It is clear that a formal place of learning – the Moscow Art College in Memory of 1905, from which Markovnikov graduated in 1978, could not then teach a way of looking which was even slightly related to contemporary art. His education was largely based on intuition, instinct and a passionate longing to create something new. In the epoch of Perestroika Markovnikov created the youth art group “Polygon”, whose members with difficulty, but courageously, investigated the possibility of abstraction in the then contemporary context. Of course, in the “zero” years the group broke up, each went his own way. However, Markovnikov retained the conviction that Art is endless experiment, hard work and a mission, to which one should have an attitude of devotional seriousness. Namely this knowledge and belief have helped him to cope with the challenge made by Picasso and to give it a decent answer. In some ways, this honest answer is supported by the very tradition of new Russian abstract art that was created primarily by the masters of the 1980s generation. For the artists of this generation, material – working with it, scrupulous observation, the ability to not only see it, but, as if, hear its breathing – was sacred.

So, Boris Markovnikov invented a method, how to stay in Art and not be secondary. The method, as any work of genius, is simple. Firstly, a painting surface of the most beautiful texture is created. Then it is ruthlessly destroyed using black paint. Further, the technique of grattage (scratching) is employed, the top layer of paint is scraped off and there appears a work of art, in which different layers of the painting’s surface are revealed in the most powerful force of permanent conflict, struggle and resistance to nonexistence. Incidentally, this path of non-reconciliation with the total onset of the banal and the secondary was chosen by another artist working with abstraction, Victor Umnov. He covered huge pieces of old chipped tin with words. However, having understood that in this way he had entered already occupied territories, he relentlessly painted over the letters, interrupted phrases with the edges of tin strips, wounding his creations, making the words almost illegible. He honestly presented the signs of struggle and resistance.

Boris Markovnikov believes that voluntary acceptance of the fact that Art no longer exists, that what remains of it is only commentaries to it and, partially, the path of Conceptualism, – is a kind of capitulation. “When the territory of Art becomes only the territory of clever people, it becomes boring. It’s engineering”.

His works are, in some ways, experiments on the limits of our consciousness and even psyche. One of his works, featured at the exhibition “Fragment”, is called “The Trinity”. This is a triptych on the theme of the study of the inner nature of light, not superficial, but deep, internal, that which is born in consciousness. It is a practical experiment. Each of the canvases offers endless movement towards the essence of the interaction of colour sequences. The rendering of the work is simply superbly beautiful. The hard work of the brain leads to a state of stupor, no less than when visiting the rooms-laboratories of colour made by the great contemporary master James Tarrell.

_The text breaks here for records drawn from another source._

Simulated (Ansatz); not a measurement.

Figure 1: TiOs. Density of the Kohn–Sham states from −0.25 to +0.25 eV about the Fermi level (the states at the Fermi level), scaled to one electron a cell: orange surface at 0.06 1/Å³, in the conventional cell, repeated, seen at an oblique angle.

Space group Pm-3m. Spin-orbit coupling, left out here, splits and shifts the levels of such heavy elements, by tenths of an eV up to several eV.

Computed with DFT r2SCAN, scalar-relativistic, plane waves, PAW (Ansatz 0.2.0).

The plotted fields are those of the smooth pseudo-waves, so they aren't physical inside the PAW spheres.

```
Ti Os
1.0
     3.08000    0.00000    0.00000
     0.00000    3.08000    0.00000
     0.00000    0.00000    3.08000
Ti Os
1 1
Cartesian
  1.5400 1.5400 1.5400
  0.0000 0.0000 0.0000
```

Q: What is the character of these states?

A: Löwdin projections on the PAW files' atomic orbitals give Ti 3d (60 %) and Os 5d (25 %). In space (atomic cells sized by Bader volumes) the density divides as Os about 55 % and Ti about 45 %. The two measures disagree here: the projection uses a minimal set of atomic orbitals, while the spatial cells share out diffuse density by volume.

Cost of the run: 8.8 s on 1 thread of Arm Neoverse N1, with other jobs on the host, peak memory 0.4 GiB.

Knowledge of the nature of material, the study of colour landscapes, and even, by Boris Markovnikov’s own admission, colour ruins, compel us to recall many of the great masters of abstract art of the second half of the 20th century – beginning of this century: from Mark Rothko to Pierre Soulages. However, Boris Markovnikov remains true to himself. He has no idols. He ecstatically experiments with material again and again. He remains an artist. Even when Art has come to an end.